Tennessee DUI Laws – Implied Consent
Tennessee, like most states, has what’s called an implied consent law. This law deems that any person who operates a motor vehicle in the state of Tennessee has given consent to a chemical test to determine the alcoholic or drug content of their blood. The test is given at the direction of a law enforcement officer, and the officer must have reasonable grounds to believe the person was driving while under the influence of an intoxicant or drug. Even though the law says “reasonable grounds,” a higher court in Tennessee has ruled that in order for the consequences of refusal to apply, the officer must find probable cause, not reasonable grounds, to believe a motorist has consumed intoxicants, and that a blood alcohol test will produce evidence of intoxication.
Prior to the test, then, there must be a belief that the driver was under the influence. This would include observations of slurred speech, bloodshot, watery eyes, or an odor of alcohol. Refusal to submit to the test will result in suspension of the driver’s license, and the driver must be advised of this prior to the test. For a first DUI offense in Tennessee, the length of suspension is usually one year.
Violation of the implied consent law is not a criminal offense, but rather a civil forfeiture. The only penalty is that the driver loses their license for one year (or longer, depending on circumstances or prior convictions). There is no jail time or fine. Thus a driver has the right to refuse to submit to the chemical test, but the right is not absolute. Even if the driver is acquitted of DUI, or the charge is dismissed or reduced, they will still be found in violation of implied consent and will have their license suspended. In this sense, refusal to submit is a matter of strict liability, which means that the state does not have to prove intent.

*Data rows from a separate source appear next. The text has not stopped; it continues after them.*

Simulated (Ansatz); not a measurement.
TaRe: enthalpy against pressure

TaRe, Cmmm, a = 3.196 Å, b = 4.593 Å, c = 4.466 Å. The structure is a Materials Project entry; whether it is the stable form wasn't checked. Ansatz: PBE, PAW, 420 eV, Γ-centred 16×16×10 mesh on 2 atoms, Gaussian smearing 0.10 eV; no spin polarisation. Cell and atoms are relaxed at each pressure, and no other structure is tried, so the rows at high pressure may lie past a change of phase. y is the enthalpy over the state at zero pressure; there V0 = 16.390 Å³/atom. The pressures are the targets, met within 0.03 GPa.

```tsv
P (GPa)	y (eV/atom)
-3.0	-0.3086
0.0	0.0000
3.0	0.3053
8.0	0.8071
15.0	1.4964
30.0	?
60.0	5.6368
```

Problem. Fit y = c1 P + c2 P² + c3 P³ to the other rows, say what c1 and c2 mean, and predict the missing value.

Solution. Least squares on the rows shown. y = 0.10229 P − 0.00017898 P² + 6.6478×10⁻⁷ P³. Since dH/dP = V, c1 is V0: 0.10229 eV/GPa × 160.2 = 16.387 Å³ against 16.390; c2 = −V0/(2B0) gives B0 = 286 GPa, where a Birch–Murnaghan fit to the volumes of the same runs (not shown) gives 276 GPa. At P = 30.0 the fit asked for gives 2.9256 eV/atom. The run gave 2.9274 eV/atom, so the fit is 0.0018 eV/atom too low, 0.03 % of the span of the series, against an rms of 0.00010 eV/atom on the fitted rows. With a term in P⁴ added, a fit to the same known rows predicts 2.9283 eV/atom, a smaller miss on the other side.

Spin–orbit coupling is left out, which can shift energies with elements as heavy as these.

Even if a driver loses their license because of refusal to submit, they may apply for a restricted license. Application is made to the court, which will prepare an order for the restricted license. The driver must then take the order, along with the necessary insurance documents, to their local driver’s license office and complete the driver’s license test. With a restricted license, the individual may drive only to work, school, church, their probation office, or certain court-ordered activities.
So what should you do if you find yourself stopped on suspicion of drunk driving and are asked to do a BAC test? Any criminal lawyer will tell you do not submit. You deprive the state of potentially damaging evidence against you. If you submit and it’s.08 or higher, that is per se evidence of intoxication and it makes the State’s job much easier to convict you (but it still might not be a slam dunk). But now you know that if you do not submit you will lose your license whatever the outcome of the case, and you’ll be informed of such by the officer. You’ll also be arrested on suspicion of DUI. The officer may tell you if you submit and pass the test (a reading under.08), you’ll be let go. Decisions, decisions. Generally I would advise not to submit, as a restricted license and a few hours in jail isn’t the worst thing that can happen to you, but it’s just a call that you’ll have to make if and when that time comes.